In APP guide, there is a code snippet:
if (A>B) {
C += D;
} else {
C -= D;
}
It says that
In the first block of code, this translates into an IF/ELSE/ENDIF sequence of
conditional code, each taking ~8 cycles. If divergent, this code executes in
~36 clocks; otherwise, in ~28 clocks. A branch not taken costs four cycles
(one instruction slot); a branch taken adds four slots of latency to fetch
instructions from the instruction cache, for a total of 16 clocks. Since the
execution mask is saved, then modified, then restored for the branch, ~12
clocks are added when divergent, ~8 clocks when not.
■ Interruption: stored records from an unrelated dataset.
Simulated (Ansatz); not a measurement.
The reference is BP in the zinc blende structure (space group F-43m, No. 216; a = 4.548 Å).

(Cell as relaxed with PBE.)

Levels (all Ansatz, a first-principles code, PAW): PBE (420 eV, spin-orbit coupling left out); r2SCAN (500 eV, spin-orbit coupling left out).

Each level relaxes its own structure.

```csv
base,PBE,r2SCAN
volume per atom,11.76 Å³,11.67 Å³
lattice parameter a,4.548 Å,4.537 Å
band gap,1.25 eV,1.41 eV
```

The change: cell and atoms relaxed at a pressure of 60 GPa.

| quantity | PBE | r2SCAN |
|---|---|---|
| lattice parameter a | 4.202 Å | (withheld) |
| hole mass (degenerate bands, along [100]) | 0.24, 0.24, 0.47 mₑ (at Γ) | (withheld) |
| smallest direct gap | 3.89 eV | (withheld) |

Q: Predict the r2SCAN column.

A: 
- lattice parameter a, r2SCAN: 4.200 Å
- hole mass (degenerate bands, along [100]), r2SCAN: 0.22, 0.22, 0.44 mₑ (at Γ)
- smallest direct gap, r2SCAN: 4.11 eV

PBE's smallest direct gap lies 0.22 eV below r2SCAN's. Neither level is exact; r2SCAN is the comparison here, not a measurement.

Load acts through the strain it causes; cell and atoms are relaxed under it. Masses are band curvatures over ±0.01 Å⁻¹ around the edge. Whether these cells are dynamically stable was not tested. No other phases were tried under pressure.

Anyway I cannot get 36 or 28…… How many cycles each line takes in both case?
Hi,
I'm curious, how did you get clock cycles count ?
ty
AMD_Accelerated_Parallel_Processing_OpenCL_Programming_Guide.
Page 125.
I have asked some people about it. It is interesting to me too.
Any jump costs a minimum of 4 quad cycles to fetch instructions from the instruction cache. With the if-else case there is a jump in either side of the branch, so you’re guaranteed a 32 clock penalty if the code is divergent. Since there’s an add in each side, that’s another 8 clocks. So 40 clocks not counting the instructions to set up the conditional. If non-divergent, then you just get 1 jump and 1 add, so you would have 20 clocks.
Courtesy: Jeff Golds
I think that's very clear. But APP guides says 36 or 28.. Is that wrong?
Unfortunately yes. We will fix it soon there.